Accusing the president of giving aid and comfort to the enemy is such a disgusting charge, such a deeply divisive, unAmerican tactic, it would be excoriated if it came from some far right blogger. That it comes from a former vice-president, violating every conceivable protocol (as he did in office), reminds me of why Cheney and Cheneyism remain such a threat to core American and Western values.

If you truly use a position of such authority to show contempt for the sitting president, to accuse him of treason, to attack him on the day he addresses the nation in a critical address, to divide him from the troops, to use sacred issues of war and peace which a president is solemnly engaging as a political weapon or as a vain and self-serving attempt to make your own record look better, then you have no core respect for the institutions and traditions and civility that make a constitutional democracy possible.

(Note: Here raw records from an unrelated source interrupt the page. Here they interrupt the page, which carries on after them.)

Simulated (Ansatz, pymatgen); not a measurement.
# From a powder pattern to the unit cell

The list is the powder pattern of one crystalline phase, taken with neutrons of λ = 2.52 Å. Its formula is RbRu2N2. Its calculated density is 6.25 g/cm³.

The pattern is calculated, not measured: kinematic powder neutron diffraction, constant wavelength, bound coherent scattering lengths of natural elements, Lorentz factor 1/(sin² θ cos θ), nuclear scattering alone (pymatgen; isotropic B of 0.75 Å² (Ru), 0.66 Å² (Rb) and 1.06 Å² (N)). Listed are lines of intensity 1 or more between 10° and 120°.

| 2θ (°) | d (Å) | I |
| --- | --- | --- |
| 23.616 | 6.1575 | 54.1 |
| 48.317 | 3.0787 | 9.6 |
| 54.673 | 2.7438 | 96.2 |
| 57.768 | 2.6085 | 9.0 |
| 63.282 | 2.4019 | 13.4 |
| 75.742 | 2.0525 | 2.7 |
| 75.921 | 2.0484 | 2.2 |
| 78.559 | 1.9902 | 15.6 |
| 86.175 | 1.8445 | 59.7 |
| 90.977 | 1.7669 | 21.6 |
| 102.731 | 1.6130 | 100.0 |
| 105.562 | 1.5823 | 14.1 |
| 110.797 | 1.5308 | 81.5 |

Look also at the focus of his attack: the civil trial of Khaled Sheikh Mohammed in New York City. All Cheney can see is the opportunity for such a figure to grandstand, as if KSM's rantings will have any effect but to demystify him. What Cheney cannot see - because he has no deep appreciation of it - is the beauty of treating a monster like KSM to the stringent calm of Western justice. And what Cheney fears - for he is no fool - is that the trial will also reveal Cheney's torture regime, how it distorted intelligence, prevented bringing suspects to justice and tarred the US for ever as a country that now does what its enemies used to do: abuse, torture and mistreat prisoners in wartime.


And the observation:

Sullivan wasn't always so fastidious about the way in which allegations of treason got raised:

The middle part of the country -- the great red zone that voted for Bush -- is clearly ready for war. The decadent left in its enclaves on the coasts is not dead -- and may well mount a fifth column.

That was Sullivan seven days after the 9/11 attacks. Sarah Palin might as well have cribbed her 2008 campaign speeches from it.

Everyone who was right about Bush's War is still waiting for an apology and a retraction on that one, by the way. And non-denial denials, just to be clear, don't count.